My God, From Whence Did It Come?
One of the best things about elderly self-made millionaires is that their business models stopped developing in approximately 1982. Which means that being Vince McMahon’s (of WWE fame) friend in the late 90’s was probably a lot like being on the development team for the Spork. No, seriously guys, what if we invented a sport that could dominate the market share for union and middle management types, AND the market share for the uncle that we regret co-signing on a loan for?
No, Vince. One plus one does not equal money. A spork is really just a broken spoon. And thusly, the XFL, one of the most televised Franken-sports ever, was created.
The XFL of personal hygiene
But How Could It Ever Go Wrong?
Well, for starters, NBC owned half of it.
You have to feel a little sorry for the mega-corporations that are in charge of taking popular content and tailoring it for the “every dude”. Frankly, none of these guys has ever been the every dude. Their exposure to the middle of the country is pretty much limited to the time they had to watch Paint Your Wagon because grandma was dying and the nursing home cheaped out on the movie channels.
This is why instead of a coin toss, there was literally a fist fight in the middle of the field for possession. Many of the cheerleaders were adult actresses. The soundtrack was mostly someone setting a Casiotone to White Snake 3 and having them mash the keys.
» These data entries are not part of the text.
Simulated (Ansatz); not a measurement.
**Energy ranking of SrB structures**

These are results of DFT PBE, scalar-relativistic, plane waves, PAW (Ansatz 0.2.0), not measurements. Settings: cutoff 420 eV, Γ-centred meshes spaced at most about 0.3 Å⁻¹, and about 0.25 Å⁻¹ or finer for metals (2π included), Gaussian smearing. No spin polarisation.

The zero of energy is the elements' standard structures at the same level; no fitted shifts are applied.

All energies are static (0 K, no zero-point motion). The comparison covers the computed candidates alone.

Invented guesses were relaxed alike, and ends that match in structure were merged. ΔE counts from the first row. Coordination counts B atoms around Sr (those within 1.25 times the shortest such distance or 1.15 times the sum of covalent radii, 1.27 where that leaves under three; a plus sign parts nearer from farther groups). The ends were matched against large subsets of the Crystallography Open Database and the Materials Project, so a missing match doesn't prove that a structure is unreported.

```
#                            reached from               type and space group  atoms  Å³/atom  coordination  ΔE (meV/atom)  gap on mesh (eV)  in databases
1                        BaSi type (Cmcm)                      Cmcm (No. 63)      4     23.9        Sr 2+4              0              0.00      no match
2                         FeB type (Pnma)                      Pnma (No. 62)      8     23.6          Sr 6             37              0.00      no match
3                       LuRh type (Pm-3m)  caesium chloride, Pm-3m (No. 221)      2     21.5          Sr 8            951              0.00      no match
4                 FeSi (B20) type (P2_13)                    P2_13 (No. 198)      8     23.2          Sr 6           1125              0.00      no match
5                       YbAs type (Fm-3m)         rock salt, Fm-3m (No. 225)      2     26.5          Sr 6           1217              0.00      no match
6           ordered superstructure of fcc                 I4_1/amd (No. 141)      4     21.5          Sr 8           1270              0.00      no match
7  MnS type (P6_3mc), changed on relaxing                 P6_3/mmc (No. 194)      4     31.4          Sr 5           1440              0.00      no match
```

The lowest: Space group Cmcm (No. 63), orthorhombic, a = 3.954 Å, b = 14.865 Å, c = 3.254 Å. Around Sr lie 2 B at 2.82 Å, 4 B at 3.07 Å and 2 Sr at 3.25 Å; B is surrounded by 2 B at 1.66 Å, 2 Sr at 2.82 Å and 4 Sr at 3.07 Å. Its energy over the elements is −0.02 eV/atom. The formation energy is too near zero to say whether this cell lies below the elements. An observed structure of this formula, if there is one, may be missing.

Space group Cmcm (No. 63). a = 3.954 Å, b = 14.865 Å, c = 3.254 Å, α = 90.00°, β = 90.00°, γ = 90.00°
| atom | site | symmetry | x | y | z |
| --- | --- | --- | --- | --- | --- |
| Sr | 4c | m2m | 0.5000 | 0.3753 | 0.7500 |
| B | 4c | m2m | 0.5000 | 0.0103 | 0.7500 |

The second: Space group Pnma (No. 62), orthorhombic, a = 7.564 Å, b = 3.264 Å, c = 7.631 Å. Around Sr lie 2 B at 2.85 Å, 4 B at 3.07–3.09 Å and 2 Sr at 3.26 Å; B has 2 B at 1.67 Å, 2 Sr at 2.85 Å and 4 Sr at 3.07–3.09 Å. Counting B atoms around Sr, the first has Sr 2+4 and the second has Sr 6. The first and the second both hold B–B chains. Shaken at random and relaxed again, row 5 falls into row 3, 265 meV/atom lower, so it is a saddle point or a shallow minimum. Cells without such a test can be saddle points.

To make things worse, no other network was willing to pimp the wares of a rival network, which means that to find out XFL scores, short of actually watching NBC, your only hope was that the unusually small door at the end of that hallway was actually a portal into Jeff Zucker’s brain.
So, at the end of 2001, Vince and NBC had an poorly exposed league that was hemorraging money like a bank safe that had just lost in an XFL coin toss, that furthermore had a target demographic of imaginary people, presumably 80’s hairstyles that had developed consciousness.
The X in XFL does not stand for XTREMEMEME!!! as the eXtreme Arena Football League had beaten them to embarrassing themselves at the trademark office. It actually stands for nothing, a la "X-mas," "Xtina," or "eXcellent use of the Seinfeld money."